Where Riddy’s previous works related in scale to a large book, these larger works are closer in scale to a window or a large television screen. They exploit a strong sense of illusion as if the artist had found a window or a frame in the present and arrested that view.
The two- and three-part works have an almost cinematic presence. In Valencia (Port), the image pans from a now-disused port building across to the wall and vista that adjoins it. The building is an abandonned relic; its windows filled with blank concrete, its door firmly closed. Alongside it, an ageing mural of the workplace is obscured by a huge Benneton poster (in English!) and pro-Republican graffiti. Two figures form a curious juxtaposition to these flat images, looking into receeding space.

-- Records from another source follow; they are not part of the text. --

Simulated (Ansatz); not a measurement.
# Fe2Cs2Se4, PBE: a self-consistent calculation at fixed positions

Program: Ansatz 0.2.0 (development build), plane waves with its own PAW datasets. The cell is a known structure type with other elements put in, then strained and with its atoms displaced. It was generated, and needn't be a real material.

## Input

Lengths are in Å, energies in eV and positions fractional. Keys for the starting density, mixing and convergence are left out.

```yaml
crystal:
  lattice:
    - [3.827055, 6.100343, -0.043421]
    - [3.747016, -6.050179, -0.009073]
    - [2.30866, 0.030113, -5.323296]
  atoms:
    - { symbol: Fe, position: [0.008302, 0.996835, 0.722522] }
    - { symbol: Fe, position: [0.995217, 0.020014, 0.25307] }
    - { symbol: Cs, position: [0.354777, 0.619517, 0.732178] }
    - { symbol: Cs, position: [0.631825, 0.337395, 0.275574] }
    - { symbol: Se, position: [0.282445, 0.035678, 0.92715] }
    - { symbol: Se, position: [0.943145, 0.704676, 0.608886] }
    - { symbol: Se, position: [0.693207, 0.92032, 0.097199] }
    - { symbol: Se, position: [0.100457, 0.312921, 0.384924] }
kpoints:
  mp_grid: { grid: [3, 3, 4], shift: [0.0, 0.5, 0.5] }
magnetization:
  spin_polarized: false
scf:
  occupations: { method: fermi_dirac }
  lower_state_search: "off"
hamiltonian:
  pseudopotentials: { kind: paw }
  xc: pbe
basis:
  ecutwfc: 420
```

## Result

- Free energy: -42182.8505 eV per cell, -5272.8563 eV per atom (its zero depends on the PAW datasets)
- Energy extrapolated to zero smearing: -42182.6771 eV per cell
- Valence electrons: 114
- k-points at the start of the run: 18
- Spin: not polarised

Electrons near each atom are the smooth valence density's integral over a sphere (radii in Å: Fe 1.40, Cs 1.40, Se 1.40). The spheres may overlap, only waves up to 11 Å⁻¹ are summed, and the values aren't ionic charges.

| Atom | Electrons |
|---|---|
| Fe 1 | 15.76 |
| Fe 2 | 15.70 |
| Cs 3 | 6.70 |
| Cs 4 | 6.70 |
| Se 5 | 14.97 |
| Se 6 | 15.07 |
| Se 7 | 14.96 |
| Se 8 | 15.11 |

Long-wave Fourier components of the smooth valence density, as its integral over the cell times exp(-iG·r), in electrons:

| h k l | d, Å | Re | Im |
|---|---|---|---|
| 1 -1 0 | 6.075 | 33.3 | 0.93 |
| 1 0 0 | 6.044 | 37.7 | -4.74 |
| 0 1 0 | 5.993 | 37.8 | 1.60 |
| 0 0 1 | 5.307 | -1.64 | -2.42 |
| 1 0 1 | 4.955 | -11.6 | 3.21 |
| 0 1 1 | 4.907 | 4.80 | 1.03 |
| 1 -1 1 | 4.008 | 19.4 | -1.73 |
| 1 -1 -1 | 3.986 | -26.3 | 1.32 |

Past and present are held simultaneously in a state of tension in Riddy’s works. The decorative frescoed walls of the Basque church in Charitte de Haut, 1996, contrast disturbingly with its vaulted ceiling and balcony. The upper space has been hastily re-patched and remains apparently disused and ignored. An unforgiving shaft of light from a skylight cuts through the calm and silence of the church.
Riddy’s approach is a respectful and almost reticent one. He characterises his images as being concerned with the gap between what is clearly described and what is seen in a photograph. His images present a contradiction; the most solid building can seem momentarily fragile and both scene and image seem to exist on the very edge of falling apart.